[Mlir-commits] [mlir] 9fe27bc - [mlir][Linalg] Allow decompose to handle ops when value of `outs` operand is used in payload.
Mahesh Ravishankar
llvmlistbot at llvm.org
Thu Jul 28 09:47:32 PDT 2022
Author: Mahesh Ravishankar
Date: 2022-07-28T16:42:54Z
New Revision: 9fe27bca7191308f9d1c4045b81554fb53da3271
URL: https://github.com/llvm/llvm-project/commit/9fe27bca7191308f9d1c4045b81554fb53da3271
DIFF: https://github.com/llvm/llvm-project/commit/9fe27bca7191308f9d1c4045b81554fb53da3271.diff
LOG: [mlir][Linalg] Allow decompose to handle ops when value of `outs` operand is used in payload.
Current implementation of decomposition of Linalg operations wouldnt
work if the `outs` operand values were used within the body of the
operation. Relax this restriction. This potentially sets the stage for
decomposing ops with reduction iterator types (but is not done here
since it requires more study).
Differential Revision: https://reviews.llvm.org/D130527
Added:
Modified:
mlir/lib/Dialect/Linalg/Transforms/DecomposeLinalgOps.cpp
mlir/test/Dialect/Linalg/decompose-ops.mlir
Removed:
################################################################################
diff --git a/mlir/lib/Dialect/Linalg/Transforms/DecomposeLinalgOps.cpp b/mlir/lib/Dialect/Linalg/Transforms/DecomposeLinalgOps.cpp
index 889c6f034f897..662ab86d0dc5a 100644
--- a/mlir/lib/Dialect/Linalg/Transforms/DecomposeLinalgOps.cpp
+++ b/mlir/lib/Dialect/Linalg/Transforms/DecomposeLinalgOps.cpp
@@ -156,42 +156,41 @@ DecomposeLinalgOp::createPeeledGenericOp(GenericOp genericOp,
SmallVector<Value> newInitValues;
SmallVector<Type> newResultTypes;
- /// The indexing map to use for the new results is obtained by
- /// - Check if the result is yielded. If so use the same indexing map as the
- /// corresponding output
- /// - Identity indexing map if the result is not yielded.

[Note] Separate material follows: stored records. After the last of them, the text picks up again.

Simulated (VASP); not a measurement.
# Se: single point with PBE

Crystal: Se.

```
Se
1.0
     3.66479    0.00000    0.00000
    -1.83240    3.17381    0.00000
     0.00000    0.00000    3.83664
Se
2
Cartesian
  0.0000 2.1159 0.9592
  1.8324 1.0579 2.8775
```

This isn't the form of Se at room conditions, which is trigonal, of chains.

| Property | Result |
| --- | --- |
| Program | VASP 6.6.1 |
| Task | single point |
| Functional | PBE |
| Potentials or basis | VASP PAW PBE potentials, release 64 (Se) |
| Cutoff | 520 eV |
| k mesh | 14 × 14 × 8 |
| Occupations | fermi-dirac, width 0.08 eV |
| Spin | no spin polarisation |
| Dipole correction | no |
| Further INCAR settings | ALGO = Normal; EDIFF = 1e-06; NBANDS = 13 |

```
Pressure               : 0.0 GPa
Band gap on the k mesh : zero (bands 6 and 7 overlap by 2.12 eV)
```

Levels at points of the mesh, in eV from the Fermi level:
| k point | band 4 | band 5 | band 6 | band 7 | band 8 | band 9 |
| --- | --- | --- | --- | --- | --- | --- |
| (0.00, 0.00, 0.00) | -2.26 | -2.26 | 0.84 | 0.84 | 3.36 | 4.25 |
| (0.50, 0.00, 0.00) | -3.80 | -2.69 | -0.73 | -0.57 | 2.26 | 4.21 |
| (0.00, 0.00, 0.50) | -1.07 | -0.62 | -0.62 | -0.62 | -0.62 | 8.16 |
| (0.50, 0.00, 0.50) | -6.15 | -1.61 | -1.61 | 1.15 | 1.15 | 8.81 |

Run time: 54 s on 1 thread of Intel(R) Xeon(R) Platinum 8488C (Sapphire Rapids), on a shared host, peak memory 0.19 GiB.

- Operation *yieldOp = body->getTerminator();
- auto getResultIndexingMap = [&](OpResult scalarOpResult) -> AffineMap {
- OpOperand *firstUseInYield = nullptr, *identityUseInYield = nullptr;
- for (OpOperand &use : scalarOpResult.getUses()) {
- if (use.getOwner() != yieldOp)
- continue;
- if (!firstUseInYield)
- firstUseInYield = &use;
- OpResult genericOpResult =
- genericOp.getResult(use.getOperandNumber()).cast<OpResult>();
- AffineMap indexingMap =
- genericOp.getTiedIndexingMapForResult(genericOpResult);
- if (indexingMap.isIdentity())
- identityUseInYield = &use;
+ // Add as many new results as the number of results of the peeled scalar op.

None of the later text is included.